KEIR RADNEDGE REPORTS: The identity of the man to lift the Brazilian national team from its post-World Cup depression will be named by the country’s football confederation on Tuesday – and he will be Brazilian.

Newly-appointed national teams co-ordinator Gilmar Rinaldi has confirmed that the CBF has not been tempted or panicked into taking the revolutionary step of bringing in a foreign coach. There had been highly fanciful talk of trying to prise Jose Mourinho away from Chelsea after the World Cup debacle.

Scolari: Time ran out in Belo Horizonte on July 8

Brazil, under Luiz Felipe Scolari, suffered the worst defeat in their history when they collapsed 7-1 to Germany in the World Cup semi-finals in Belo Horizonte; then they suffered a second consecutive defeat for the first time since the early 1940s in falling 3-0 to Holland in the third place play-off.

Scolari, under whom Brazil had won the World Cup in 2002, resigned two days later along with his national teams’ co-ordinator Carlos Alberto Parreira.

Suspended

The CBF also dispensed with media director Rodrigo Paiva, a close confidante of Scolari down the years but who had been suspended by FIFA at the World Cup after a tunnel clash with Chile forward Mauricio Pinilla drew a red card from referee Howard Webb at half-time during Brazil’s second round shootout win.

Jose Maria Marin, outgoing CBF president, last week named one-time goalkeeper and later players’ agent Rinaldi as new co-ordinator with a brief to find a new national coach as soon as possible.

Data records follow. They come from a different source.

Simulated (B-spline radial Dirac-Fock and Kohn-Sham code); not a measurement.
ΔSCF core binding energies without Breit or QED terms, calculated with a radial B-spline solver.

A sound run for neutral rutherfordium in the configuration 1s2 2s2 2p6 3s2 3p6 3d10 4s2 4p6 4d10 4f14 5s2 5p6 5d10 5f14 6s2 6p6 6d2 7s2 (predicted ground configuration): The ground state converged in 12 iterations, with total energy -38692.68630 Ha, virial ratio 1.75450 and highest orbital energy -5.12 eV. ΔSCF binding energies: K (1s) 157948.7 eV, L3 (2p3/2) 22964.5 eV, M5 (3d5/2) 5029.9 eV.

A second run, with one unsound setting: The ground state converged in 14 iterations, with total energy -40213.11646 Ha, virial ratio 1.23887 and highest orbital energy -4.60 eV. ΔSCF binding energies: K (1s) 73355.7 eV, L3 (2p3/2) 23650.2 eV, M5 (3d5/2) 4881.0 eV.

Rinaldi, who has insisted that he has now ceased to be a player agent, appears to have succeeded with an announcement that the new man will be named on Tuesday.

An early favourite was Muricy Ramalho, coach of Sao Paulo and formerly boss of – among others – Botafogo, Internacional PA, Palmeiras. Another leading contender is Dunga, World Cup-winning captain in 1994 then manager of the team who did not even reach the last four in 2010; they were knocked out by Holland in the quarter-finals in South Africa.

A statement from the CBF said: “The president of the CBF, Jose Maria Marin, will present the new coach of the Brazilian national team at a news conference at 11 am this Tuesday.”

Rinaldi added: “I do not believe that this is the right time [to bring in a foreign coach]. We are looking within our own ‘home’ with all its strengths and weaknesses.”

The new man will have little time in which to tinker with selection and tactics. Brazil play the Copa America next summer and then will be expected – once again! – by home fans to win the Olympic football ghold medal for the first time in their history in Rio de Janeiro in 2016.